I’ve been learning more about being organized since transitioning to full-time independent research a few months ago. I wanted to write down a few things I’ve learned about organizing one’s time. I have notes on how to organize a startup or a seminar, but this is less domain-specific. It’s about behaviors that ensure that (1) important things are attended to, and (2) that attention is effective and advancing. This is not a recipe for a healthy life. It might be healthier than the unorganized life of a similar level of demands, but what organization does is allow you to be effective, not stress-free. And beware: effectiveness can breed demands.
For some people, it’s important in what space, or hour, or community one’s work is done. My approaches do not require those, though those features can support and multiply the results.
Organization is about time and enumeration. Everything takes time, and being able to predict the amount of time is key. Work takes time: I allot 40-60 hours to it, and rarely let it take more than that. Relationships take time: About 40 waking hours seems to be a sweet spot for me, including meals and handling unplanned situations. With time for sleep and grooming, that leaves about 20 hours for everything else. I apply my organization to the work hours and most of the everything else hours.
By “enumeration”, I mean identifying distinct tasks, specifying priorities amongst them, and allocating time for them. I am best at predicting programming tasks: how many elements and sub-elements I need, how long each will take to build or to understand and make operational someone else’s work, and how much time I can expect to lose with bugs and dead-ends. The idea is similar elsewhere.

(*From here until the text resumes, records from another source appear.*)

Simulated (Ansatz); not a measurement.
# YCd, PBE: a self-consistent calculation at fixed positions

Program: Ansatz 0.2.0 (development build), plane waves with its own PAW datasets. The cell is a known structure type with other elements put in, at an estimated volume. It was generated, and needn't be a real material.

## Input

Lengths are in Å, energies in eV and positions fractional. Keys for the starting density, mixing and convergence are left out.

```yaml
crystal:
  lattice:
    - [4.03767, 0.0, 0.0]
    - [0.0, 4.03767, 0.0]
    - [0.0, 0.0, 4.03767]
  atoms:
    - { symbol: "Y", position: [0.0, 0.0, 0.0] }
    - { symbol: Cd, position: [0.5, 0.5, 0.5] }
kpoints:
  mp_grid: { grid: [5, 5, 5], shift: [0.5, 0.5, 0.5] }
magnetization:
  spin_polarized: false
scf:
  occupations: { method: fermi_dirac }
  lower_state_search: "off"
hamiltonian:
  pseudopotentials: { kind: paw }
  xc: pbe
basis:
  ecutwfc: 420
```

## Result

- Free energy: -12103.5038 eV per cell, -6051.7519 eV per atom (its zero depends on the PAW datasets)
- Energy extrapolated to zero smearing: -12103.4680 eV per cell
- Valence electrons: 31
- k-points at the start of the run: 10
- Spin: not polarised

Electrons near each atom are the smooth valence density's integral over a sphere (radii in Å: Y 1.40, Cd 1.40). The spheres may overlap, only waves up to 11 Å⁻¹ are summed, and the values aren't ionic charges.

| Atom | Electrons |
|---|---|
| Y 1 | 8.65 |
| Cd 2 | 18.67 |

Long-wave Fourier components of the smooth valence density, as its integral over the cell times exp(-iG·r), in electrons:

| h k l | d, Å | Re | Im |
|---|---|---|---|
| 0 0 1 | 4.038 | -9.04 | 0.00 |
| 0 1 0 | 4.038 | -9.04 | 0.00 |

Here are the principles that seem generally applicable across the systems:
1. Use a technology that is both easy and available. Both physical and electronic technologies (and combinations) work fine. I’ve used note cards, note pads, printed schedules, physical mnemonics, spreadsheets, and plenty of websites. Currently, my system involves a note book, workflowy, google calendar, and an electronic translation of a previous notecard system.
2. Set priorities seasonally. Decide on 4 – 20 projects (depending on how much time you have, and how much time you want to give each), and enshrine those as your current priorities, at least for the portion of your time you’re organizing.
3. For projects that you want to “complete” and require time to get there, construct a schedule of deliverables. Treat each project like a class and write a syllabus for that class.
4. Recognize when a system is no longer functioning and replace it. I have used dozens of systems of organizing my time and enumerating priorities, and one thing I’ve learned is that most systems have a decay rate. The decay rate is related to how “unnatural” it allows you to be. I don’t know if we should be making systems that allow us to be unnatural, but they seem to satisfy other natural drives.
5. Respond to most emails once per day (unless it’s part of your job to respond, in which case just avoid responding to personal emails). Avoid checking email/IM/texts/blogs except at designated times.
6. Add ideas that you can’t deal with immediately to a list. Those ideas might become priorities for later seasons.
7. “Decompression” is insidious. 5 minutes seems healthy. But for me, if it involves brain candy, like blogs or video, it can take hours and leave me dissatisfied. Better to combine it with something else: reading or walking seem to work best.